Look at legislation, in particular bills that are kept secret and have to be rushed through the confirmation process without reading or debate - there have been many of these recently done in the name of security or counter-terrorism. How healthy do you think this is to democractic government and what motive do you think is attitributable to trying to keep details like this secret? It only takes a stealthy one liner inserted somewhere into a 400 page bill that noone notices to re-introduce gas chambers or to crush the rights of citizens or to carry out some other harmful act.
Or finance and banking regulation. How much harm has been caused by the secretive credit default swap 'financial innovation' products that leverage against the realestate markets in Europe and the US? When credit rating agencies lie and claim A+++ ratings on securities that at their base level, after navigating through the layers of intentional concealment and obfuscation.. are based on cash-strapped heavily indebted people who are missing mortgage payments routinely, charging everything up on their credit cards, and in a suffering jobs market where sudden unemployment is both likely and catastrophic. Do you think it would be as much of a problem if the multi-trillions of dollars in junk assets were accurately labelled as junk before all those investors were scammed out of their cash?
The stance of secrecy and obfucation and attacks against transparency and openness is almost always bad, and almost always motivated by desire to do harm or commit crime. What is really in corexit, and could it possibly be a problem that thousands of litres of the stuff are being pumped into a ecologically and commerically important area off the US gulf coast? 'Trust us!' say BP, just like Tony Blair said before invading Iraq, and didnt that turn out to be wonderful for all involved.

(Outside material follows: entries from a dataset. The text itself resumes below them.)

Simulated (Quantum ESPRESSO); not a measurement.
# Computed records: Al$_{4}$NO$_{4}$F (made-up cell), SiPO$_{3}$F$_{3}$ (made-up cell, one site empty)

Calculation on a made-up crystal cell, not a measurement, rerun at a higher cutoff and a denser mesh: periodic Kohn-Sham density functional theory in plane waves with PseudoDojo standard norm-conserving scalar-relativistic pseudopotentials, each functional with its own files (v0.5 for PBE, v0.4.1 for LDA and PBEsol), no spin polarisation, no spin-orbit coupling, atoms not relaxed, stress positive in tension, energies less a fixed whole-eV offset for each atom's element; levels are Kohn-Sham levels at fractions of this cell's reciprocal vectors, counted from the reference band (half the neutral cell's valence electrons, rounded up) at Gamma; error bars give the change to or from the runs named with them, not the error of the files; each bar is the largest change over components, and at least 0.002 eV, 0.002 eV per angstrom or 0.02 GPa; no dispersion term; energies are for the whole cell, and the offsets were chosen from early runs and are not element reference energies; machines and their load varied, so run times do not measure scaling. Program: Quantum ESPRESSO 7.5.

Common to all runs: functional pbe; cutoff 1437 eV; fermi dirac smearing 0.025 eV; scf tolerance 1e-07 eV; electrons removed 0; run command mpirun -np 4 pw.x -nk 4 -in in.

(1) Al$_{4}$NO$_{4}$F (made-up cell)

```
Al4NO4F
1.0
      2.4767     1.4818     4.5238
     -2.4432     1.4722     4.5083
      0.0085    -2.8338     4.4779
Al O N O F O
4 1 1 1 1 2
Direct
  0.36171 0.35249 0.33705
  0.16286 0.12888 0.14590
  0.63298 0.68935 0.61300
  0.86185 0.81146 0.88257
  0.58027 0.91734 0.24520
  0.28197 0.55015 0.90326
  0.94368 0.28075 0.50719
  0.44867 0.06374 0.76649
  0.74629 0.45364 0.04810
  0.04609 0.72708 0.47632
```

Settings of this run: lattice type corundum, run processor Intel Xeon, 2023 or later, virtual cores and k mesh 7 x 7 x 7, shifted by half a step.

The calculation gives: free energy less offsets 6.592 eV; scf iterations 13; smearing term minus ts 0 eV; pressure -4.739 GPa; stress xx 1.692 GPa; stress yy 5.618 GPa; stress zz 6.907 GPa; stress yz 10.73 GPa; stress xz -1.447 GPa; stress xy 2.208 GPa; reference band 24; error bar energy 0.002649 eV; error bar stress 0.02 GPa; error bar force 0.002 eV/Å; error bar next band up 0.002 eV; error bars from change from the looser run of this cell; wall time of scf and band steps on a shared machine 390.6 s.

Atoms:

In software terms, wouldnt you like to know whats happening to your systems and your data every time you use a particular program? That it isnt secretly scanning your RAM and swap space looking for website passwords and pin numbers for the online banks you use? Software companies have been caught doing this incidentally, and harvesting and uploading all this data to 3rd party sites without the permissions of users. Its naive to the point of carelessness and incompetance to blindly trust random programs and hope some faceless CEO in some office somewhere doesnt decide to screw you for profit on any given day.
Not so with Free Software thank you very much.